Question

How do you derive the area formula for a parallelogram?

Answer 1

Hint: At first, we divide the parallelogram into two triangles by joining any two opposite vertices. These two triangles are exactly the same (congruent) and thus have equal areas. The area of the parallelogram is the summation of the individual areas of the two triangles. We drop a perpendicular from a vertex to its opposite side to get an expression for the height of the triangles. The area of the individual triangle is ${\displaystyle \frac{1}{2}}\times base\times height$ .The area of the parallelogram being twice the area of the triangle, thus becomes after evaluation $base\times height$ .
Complete step by step answer:
The parallelogram can be divided into two triangles by constructing a diagonal by joining any two opposite vertices.

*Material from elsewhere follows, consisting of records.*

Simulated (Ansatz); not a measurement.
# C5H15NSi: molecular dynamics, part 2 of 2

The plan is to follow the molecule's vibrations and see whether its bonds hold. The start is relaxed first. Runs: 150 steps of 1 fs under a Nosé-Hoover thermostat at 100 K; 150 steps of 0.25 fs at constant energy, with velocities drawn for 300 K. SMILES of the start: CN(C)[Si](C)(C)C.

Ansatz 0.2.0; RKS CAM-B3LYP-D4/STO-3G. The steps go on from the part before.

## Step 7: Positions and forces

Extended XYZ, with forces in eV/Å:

In the above figure, $\mathrm{\Delta }ABD$ and $\mathrm{\Delta }BCD$are the two such triangles. These two triangles have:
$AB=CD$ (as opposite sides of a parallelogram are equal)
$AD=BC$ (opposite sides of a parallelogram are equal)
$BD$ is common
Thus, the two triangles are congruent to each other by SSS axiom of congruence. Since, the areas of two congruent triangles are equal,
$\Rightarrow area\left(\mathrm{\Delta }ABD\right)=area\left(\mathrm{\Delta }BCD\right)$
Now, we need to find the area of $\mathrm{\Delta }ABD$ . We draw a perpendicular from $D$ to the side $AB$ and name it as $DE$ . Thus, $\mathrm{\Delta }ABD$ is now a triangle with base $AB$ and height $DE$ .
Then, the area of the $\mathrm{\Delta }ABD$ becomes
$area\left(\mathrm{\Delta }ABD\right)={\displaystyle \frac{1}{2}}\times base\times height$
$\Rightarrow area\left(\mathrm{\Delta }ABD\right)={\displaystyle \frac{1}{2}}\times AB\times DE$
The area of $\mathrm{\Delta }BCD$ being equal to that of $\mathrm{\Delta }ABD$ is also ${\displaystyle \frac{1}{2}}\times AB\times DE$ .
The area of the parallelogram $ABCD$ is the summation of the areas of the two triangles, which is
$\Rightarrow area\left(||gmABCD\right)=2\times {\displaystyle \frac{1}{2}}\times AB\times DE$
$\Rightarrow area\left(||gmABCD\right)=AB\times DE$
It is to be noted that the perpendicular $DE$ is also the height of the parallelogram $ABCD$ and the base $AB$ is also the base of the parallelogram $ABCD$ .
Thus, we can write the general expression of the formula of the area of a parallelogram as
$area\left(||gmABCD\right)=base\times height$
Where $base$ indicates any one of the sides and $height$ indicates the perpendicular distance between this side and its opposite side.

Note: Students must be careful while drawing the perpendicular and must remember that perpendicular must be drawn from the opposite side to the side taken as base. Area of a parallelogram can also be derived by assuming any two adjacent sides of it as two vectors say $\overrightarrow{a}$ and $\overrightarrow{b}$ . Then, the area becomes
$area\left(||gmABCD\right)=\overrightarrow{a}\times \overrightarrow{b}$